Most investors want to know how to beat the market. They are always looking for the next hot stock or tip that is going to boost their returns into the stratosphere. The truth is, there are only two proven ways to beat the stock market:
- Trade on superior information
Of these, chances are you have a better shot at being lucky than you do of obtaining superior information. Think about how you usually come across news about companies. For most people it is through the news. Odds are that if you know the information, everyone else does as well. This is the basic definition of the efficient market hypothesis. It states that the market is always pricing in new information. So, by the time you get the information, the stock market has already factored this information into account.
As for luck, Eugene Fama and Kenneth French completed a study, Luck versus Skill in the Cross Section of Mutual Fund Returns. In the study they found that US equity fund managers from 1984 through 2006 most actively-managed fund performed worse than the market when taking into account fees.
But what about the handful of managers that did beat the market? Fama and French created simulated portfolios which showed that the majority of managers that beat the market did so based on luck and not on skill.

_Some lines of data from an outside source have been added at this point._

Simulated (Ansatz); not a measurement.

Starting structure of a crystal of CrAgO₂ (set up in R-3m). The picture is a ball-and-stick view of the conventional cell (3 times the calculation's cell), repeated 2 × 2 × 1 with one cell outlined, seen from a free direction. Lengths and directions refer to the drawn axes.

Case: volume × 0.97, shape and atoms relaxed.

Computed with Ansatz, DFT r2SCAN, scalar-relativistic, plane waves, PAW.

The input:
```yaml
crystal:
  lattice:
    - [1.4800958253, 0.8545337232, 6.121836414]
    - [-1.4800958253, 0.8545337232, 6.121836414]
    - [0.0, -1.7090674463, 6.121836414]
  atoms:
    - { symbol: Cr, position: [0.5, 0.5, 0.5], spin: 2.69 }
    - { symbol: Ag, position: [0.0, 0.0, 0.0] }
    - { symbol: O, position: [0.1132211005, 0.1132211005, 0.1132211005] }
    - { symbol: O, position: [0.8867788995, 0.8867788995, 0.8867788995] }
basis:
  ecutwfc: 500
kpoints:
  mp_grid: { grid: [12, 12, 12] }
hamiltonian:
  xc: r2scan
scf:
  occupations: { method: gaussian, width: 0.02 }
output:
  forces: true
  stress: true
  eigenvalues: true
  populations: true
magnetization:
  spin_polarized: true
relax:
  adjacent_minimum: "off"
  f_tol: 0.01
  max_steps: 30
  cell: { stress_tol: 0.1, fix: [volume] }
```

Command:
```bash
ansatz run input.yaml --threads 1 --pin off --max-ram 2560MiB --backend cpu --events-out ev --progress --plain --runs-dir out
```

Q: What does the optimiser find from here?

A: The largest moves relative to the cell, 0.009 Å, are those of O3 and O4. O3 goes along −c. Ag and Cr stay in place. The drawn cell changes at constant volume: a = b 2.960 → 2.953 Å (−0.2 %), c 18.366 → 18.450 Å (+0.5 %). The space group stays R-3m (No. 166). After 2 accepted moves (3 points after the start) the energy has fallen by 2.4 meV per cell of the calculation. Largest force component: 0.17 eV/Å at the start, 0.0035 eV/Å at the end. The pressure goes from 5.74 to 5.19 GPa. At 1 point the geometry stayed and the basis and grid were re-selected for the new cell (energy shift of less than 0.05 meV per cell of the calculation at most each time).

What does this tell us? It tells us that the odds of you being in possession of superior information is unlikely and that those that beat the market are simply lucky. If you’ve ever been to Vegas, you know that at some point, your luck is going to run out.
Your best solution is to invest in a well-diversified portfolio of low cost funds and ETFs that track the market. There is no point in paying more for actively managed funds when the chances are that extra cost doesn’t pay off through increased returns.